For the first time in a long time, my environment is a safe and secure one and that brings me joy beyond belief, and finally I am home, but its time for me to admit that I’ve come back in pieces. Fragments of the person who left to try and make something of herself. In reality I’ve returned in a babushka doll and someone’s misplaced some of my insides. I'm also a lot of the time missing the one thing that makes me who I am, a Mother. 

You know what though, it’s OK, well, it's not, but you deal with it, you adapt. I have and always will live my life as who I am, I don’t pretend to be someone I am not. I don’t pretend that I’m not in pain, but it’s time for me now to acknowledge it. I will never be the same again. I will never be that person I once was. Flowers die, but some plant seeds in the process.

I need to find some peace with myself, but what I know now, which I refused to believe before, is that I am more than the person I once was. I am allowed to be upset, and to be angry and to feel. I’m allowed to feel, and if you feel something, it’s real, and that is your truth. Never apologise for your truth. You will tire from searching for something to make you whole again, when the piece missing, or lost, is lost for good reason.

You’ll find what is missing within yourself, that’s what I tell myself, everything’s an adjustment. I know my worth is in there too, and it’s not insecurities. I’m secure in knowing that I’ve been through a hell of a lot and got out the other side, albeit slightly bruised. 

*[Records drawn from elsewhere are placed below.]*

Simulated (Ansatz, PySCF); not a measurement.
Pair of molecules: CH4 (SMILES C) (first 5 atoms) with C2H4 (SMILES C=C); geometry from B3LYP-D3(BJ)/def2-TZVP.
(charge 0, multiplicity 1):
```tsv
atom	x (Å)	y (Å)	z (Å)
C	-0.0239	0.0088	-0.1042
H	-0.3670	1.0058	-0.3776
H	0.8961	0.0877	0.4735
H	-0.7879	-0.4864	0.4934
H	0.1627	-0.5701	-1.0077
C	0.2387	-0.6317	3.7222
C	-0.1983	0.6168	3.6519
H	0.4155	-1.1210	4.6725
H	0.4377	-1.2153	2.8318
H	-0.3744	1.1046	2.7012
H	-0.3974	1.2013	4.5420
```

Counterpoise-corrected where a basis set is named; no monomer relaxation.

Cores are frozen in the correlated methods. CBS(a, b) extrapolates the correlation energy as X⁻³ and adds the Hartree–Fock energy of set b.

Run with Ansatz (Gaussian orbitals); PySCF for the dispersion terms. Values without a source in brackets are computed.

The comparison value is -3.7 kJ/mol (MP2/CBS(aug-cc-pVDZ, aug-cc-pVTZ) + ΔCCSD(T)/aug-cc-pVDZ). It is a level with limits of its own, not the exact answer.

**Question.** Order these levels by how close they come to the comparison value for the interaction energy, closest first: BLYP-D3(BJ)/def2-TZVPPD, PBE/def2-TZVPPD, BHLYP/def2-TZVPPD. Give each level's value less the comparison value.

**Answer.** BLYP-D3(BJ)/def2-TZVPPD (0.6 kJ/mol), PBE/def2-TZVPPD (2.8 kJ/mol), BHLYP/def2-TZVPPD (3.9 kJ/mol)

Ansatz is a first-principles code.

If people can’t see my value, then I can’t see any of theirs, and if something makes you happy, and sad, and cross and confused, it makes you feel something then that’s the value you need to keep hold of. It reminds you that you’re real, we are human beings after all, there’s no point fighting nature. 

Perhaps I'm less lost than I thought I was, maybe I just needed reminding. See, that's the magic in writing, and reading, you never know what you might find at the end of it. A little piece of yourself.